Sorensen, whose earlier book Kennedy: the Classic Biography was on bestseller lists for months, was promoting a current memoir, Counselor: A Life at the Edge of History, and was appearing in a program sponsored by the humanitarian nonprofit Roots of Peace. Much of the newer book focuses on his years with JFK, beginning with an interview at the age of 24, fresh out of the University of Nebraska law school. When he asked then-senator Kennedy what he would want him to do if hired, Sorensen recalls, he was given a long list of proposed meetings  with powerful figures and the task of “crafting a legislative program for the economic revival of New England, and I thought that was pretty tall cotton.”

Sorensen, who is acknowledged as author of most of Kennedy’s speeches (though not the inaugural), said the President was unjustly criticized for not writing his own. In those days before press secretaries, communication staffers and speechwriting committees, he said, “it was always a collaborative effort” between the two men. “My office was right down the hall from his in the West Wing, and it was just the President and me. Only the President revised and corrected.”

Kennedy, Sorensen said, resisted advice to send combat troops into Vietnam and bombers into North Vietnam, and to use force in other parts of Indochina. “Thank goodness I learned from the Bay of Pigs,” he quoted JFK as saying; “otherwise I’d have listened to (that) advice.”

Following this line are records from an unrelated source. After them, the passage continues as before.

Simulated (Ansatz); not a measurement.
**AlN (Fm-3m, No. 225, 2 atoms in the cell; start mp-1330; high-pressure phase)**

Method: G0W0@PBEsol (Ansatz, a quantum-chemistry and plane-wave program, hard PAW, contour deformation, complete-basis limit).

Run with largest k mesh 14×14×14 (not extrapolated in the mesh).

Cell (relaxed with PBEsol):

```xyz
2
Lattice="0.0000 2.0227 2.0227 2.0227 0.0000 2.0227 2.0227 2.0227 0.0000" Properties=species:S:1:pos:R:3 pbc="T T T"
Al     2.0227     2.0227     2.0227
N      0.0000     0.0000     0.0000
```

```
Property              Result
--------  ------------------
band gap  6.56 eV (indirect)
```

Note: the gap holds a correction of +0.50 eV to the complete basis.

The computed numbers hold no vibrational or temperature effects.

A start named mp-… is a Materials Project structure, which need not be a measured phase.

But as to Kennedy’s assurance, in a 1963 speech, that “the world knows America will never start a war,” Sorensen said, “that was then… I’m not so sure about now.”

In response to an audience question about what he missed the most, Sorensen said he would want the world to remember that Kennedy began to lay the foundation for peace, through such programs as aid to education, civil rights programs and the Peace Corps, and was a man of peace. “I miss having a friend like that in the White House.”